Audit: Aging water meters, leaks cost Apopka $1.2 million
Many of Apopka’s “smart” water meters apparently can’t read.
An audit ordered by the Apopka City Council last fall blamed the failing high-tech meters for the city’s inability to account for 750 million gallons of water piped to residential and business customers in 2016. The lost water represents 26.1 percent of drinking water distributed by the city and is enough to fill 1,136 Olympic-size pools. The audit estimated the city lost $1.2 million in revenue in 2016 from meter failures and system leaks.
“It’s a costly infrastructure problem,” said Joe Kilsheimer, whose four-year term as Apopka mayor ended Tuesday when his successor Bryan Nelson was sworn in.
The city’s consumptive wateruse permit with the St. Johns River Management District says “unaccounted for” water cannot exceed 10 percent. St. Johns
spokeswoman Danielle Spears said the agency sampled audits from a handful of Central Florida cities with smart meters — including Casselberry, Ocoee, Sanford and Winter Park — and each showed less than 10 percent water loss.
The smart meters, introduced in Orange County’s second-largest city in 2007 at a cost of $3 million, feature technology designed to read devices that track the amount of water used at a home or business. Those figures are then transmitted via radio frequencies to city computers, which tally a customer’s monthly water bill.
The meters were supposed to improve waterbilling accuracy and save money by reducing a cadre of meter readers who gathered billing data manually by visually inspecting the meters.
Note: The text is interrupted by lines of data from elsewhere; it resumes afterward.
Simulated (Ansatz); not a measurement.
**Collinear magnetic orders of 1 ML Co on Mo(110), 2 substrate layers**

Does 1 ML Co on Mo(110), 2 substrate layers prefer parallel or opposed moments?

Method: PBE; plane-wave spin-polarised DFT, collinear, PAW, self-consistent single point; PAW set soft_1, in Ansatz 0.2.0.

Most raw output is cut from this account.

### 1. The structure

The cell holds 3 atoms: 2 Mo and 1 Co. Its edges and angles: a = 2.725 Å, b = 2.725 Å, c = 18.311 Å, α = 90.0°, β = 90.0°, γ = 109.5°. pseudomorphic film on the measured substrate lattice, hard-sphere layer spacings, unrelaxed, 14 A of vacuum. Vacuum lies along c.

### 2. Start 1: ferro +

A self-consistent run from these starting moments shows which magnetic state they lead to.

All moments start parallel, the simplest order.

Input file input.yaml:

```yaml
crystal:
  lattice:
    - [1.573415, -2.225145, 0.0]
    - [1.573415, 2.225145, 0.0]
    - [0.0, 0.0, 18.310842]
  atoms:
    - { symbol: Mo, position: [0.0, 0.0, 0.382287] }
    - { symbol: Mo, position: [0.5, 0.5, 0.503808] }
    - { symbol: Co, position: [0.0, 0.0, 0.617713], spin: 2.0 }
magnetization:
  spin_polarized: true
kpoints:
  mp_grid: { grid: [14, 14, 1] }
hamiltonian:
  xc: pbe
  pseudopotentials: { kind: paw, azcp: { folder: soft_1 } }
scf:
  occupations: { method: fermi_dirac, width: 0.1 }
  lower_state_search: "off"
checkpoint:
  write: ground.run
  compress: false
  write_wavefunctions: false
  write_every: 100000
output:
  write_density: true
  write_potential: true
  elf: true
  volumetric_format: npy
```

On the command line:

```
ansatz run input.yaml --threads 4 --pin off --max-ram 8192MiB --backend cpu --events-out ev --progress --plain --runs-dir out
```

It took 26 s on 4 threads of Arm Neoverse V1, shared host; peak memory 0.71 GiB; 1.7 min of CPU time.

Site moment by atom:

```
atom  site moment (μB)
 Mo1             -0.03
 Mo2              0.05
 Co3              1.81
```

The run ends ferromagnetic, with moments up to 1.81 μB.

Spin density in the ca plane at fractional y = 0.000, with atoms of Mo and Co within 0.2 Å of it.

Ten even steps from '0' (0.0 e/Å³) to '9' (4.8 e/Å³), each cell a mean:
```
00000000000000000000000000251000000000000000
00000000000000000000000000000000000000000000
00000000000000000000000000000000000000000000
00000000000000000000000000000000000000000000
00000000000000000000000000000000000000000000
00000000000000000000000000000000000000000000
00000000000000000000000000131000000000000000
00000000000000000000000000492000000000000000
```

But as Apopka’s smart meters have aged, the amount of water considered “unaccounted for” has increased.
When the city used humans to read meters, typically the amount of unaccounted-for water was calculated as about 2 percent to 4 percent. A state-mandated audit in 2014 showed Apopka’s percentage had risen to 9.9 percent.
That was troubling because it is more than double the amount of lost water allowed under the permit Apopka uses to draw water from the Lower Floridan Aquifer.
High rates of unaccounted-for water often signal breaks or leaks in a city’s miles of water lines. Apopka has 360 miles of pipe.
“We are communicating with them about the 26.1 percent loss,” Spears said in an email. “The rule also says that when it’s over 10 percent they must do things like conduct a meter survey, leak detection, etc.”
Apopka’s system assessment, performed by a consultant for $20,000, was prompted by complaints from customers upset about erratic swings in their water bills, which possibly were related to malfunctioning meters.
Though Apopka was among the first in the region to switch to smart meters, it did not routinely test them for accuracy or have a replacement program as other utilities do.
For example, Winter Garden City Manager Mike Bollhoefer said his city figures on $250,000 a year to switch out and update smart meters.
“You have to,” he said. “Smart meters have to be replaced periodically because they go bad.”
Sanford also has an aggressive replacement program, budgeting $300,000 for new meters.
The Orlando Utilities Commission finished installing 150,000 smart water meters in 2015 to help catch leaks and give customers more up-to-date information about their water use, OUC spokesman Tim Trudell said.
He said all utilities, no matter how modern their system, lose some water.
“We haven’t been perfect,” Trudell said. “But every time I’ve ever looked at it, [water loss] was well below 10 percent.”
As the Apopka audit was under way, the city embarked on an “accelerated meter change-out program,” replacing 100 meters a week to lower unaccounted-for losses.
Apopka’s high-tech meters made a big splash when first installed.
A representative of the meter company boasted about the switch, saying it was “like going from the Flintstones to the Jetsons."
But Kilsheimer said cities ought to take heed.
“This is something cities should be paying keen attention to,” he said. “With water being a critical issue in Florida, knowing exactly how much water you’re taking out of the ground and how much you’re billing is something all cities are going to have to pay increasing attention to.”